Interview - Consent provides more security

“Translation from original content published by Viuz in Decembre 2018”


Sirdata has data at heart. In other words, the company felt GDPR impact.

How did she adapt?
How have advertisers and publishers reacted?
What are the next steps?

We interviewed its President, Benoît Oberlé, also IAB France board member and IAB task force co-leader.


What is your activity about ? How did GDPR impact you?

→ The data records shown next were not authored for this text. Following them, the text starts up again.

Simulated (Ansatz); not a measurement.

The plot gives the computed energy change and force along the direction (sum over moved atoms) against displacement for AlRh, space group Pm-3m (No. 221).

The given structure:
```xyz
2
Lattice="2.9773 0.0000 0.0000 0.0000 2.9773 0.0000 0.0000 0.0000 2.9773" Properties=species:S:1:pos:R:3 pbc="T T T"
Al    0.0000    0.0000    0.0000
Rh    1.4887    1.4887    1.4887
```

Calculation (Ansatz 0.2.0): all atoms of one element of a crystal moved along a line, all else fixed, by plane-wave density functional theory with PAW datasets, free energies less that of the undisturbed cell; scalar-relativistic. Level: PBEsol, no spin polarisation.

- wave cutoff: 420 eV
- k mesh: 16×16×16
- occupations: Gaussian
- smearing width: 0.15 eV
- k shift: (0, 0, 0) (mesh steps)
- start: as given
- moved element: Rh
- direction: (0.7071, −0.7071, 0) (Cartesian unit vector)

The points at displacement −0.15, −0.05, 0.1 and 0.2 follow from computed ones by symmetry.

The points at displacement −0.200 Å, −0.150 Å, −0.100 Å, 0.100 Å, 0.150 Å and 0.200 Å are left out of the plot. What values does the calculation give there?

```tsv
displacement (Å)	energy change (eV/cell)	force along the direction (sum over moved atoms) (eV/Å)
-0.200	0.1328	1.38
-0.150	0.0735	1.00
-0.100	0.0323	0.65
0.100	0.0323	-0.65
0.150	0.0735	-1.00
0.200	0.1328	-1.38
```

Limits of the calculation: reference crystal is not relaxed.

Historically, Sirdata works with Publishers and other partners to aggregate socio-demographic data, infer Consumption Intents issued from web user surfing analysis (semantic) and model with Panel Data as the Kantar TGI study the audience segments it provides to its clients for media activation (SSP, DSP, ad-networks) or audience enrichment (DMP, CDP, CRM) with anti-churn or customer conquest logics.
Our constant efforts to bring more understanding and control to Internet users have led us to radically and sustainably change the whole of our organization, our flows and our procedures.
These upheavals have fortunately not penalized our customers in terms of data quality, on the contrary: Data Governance and control are synonymous of efficiency … On the other hand the impact on our volumes has been considerable: at first we had to stop working with 35% of our sources that did not bring enough level of commitment! Then, taking into account the consent signals transmitted as part of the IAB Europe Transparency & Consent Framework led us to reject half of the data received. Time, a correct consent rate, and new partners have allowed us to return to past volumes.

How did brand side react?

Often the first reaction in programmatic has been to reduce third-party data targeting in favor of first party data (retargeting). Then came the awareness time: these first-party data transfers are often without valid lawful bases for processing while with a consent signal attached to each third data Sirdata thus brings much more security to brands.

And … Publisher side?

Some publishers have invested to target compliance, others make lots of efforts to display compliance tools without fulfilling full process, and finally some feel, wrongly, not at all concerned: we see so many things! Globally, and fortunately, the user can rejoice since everything is moving in the right direction, his.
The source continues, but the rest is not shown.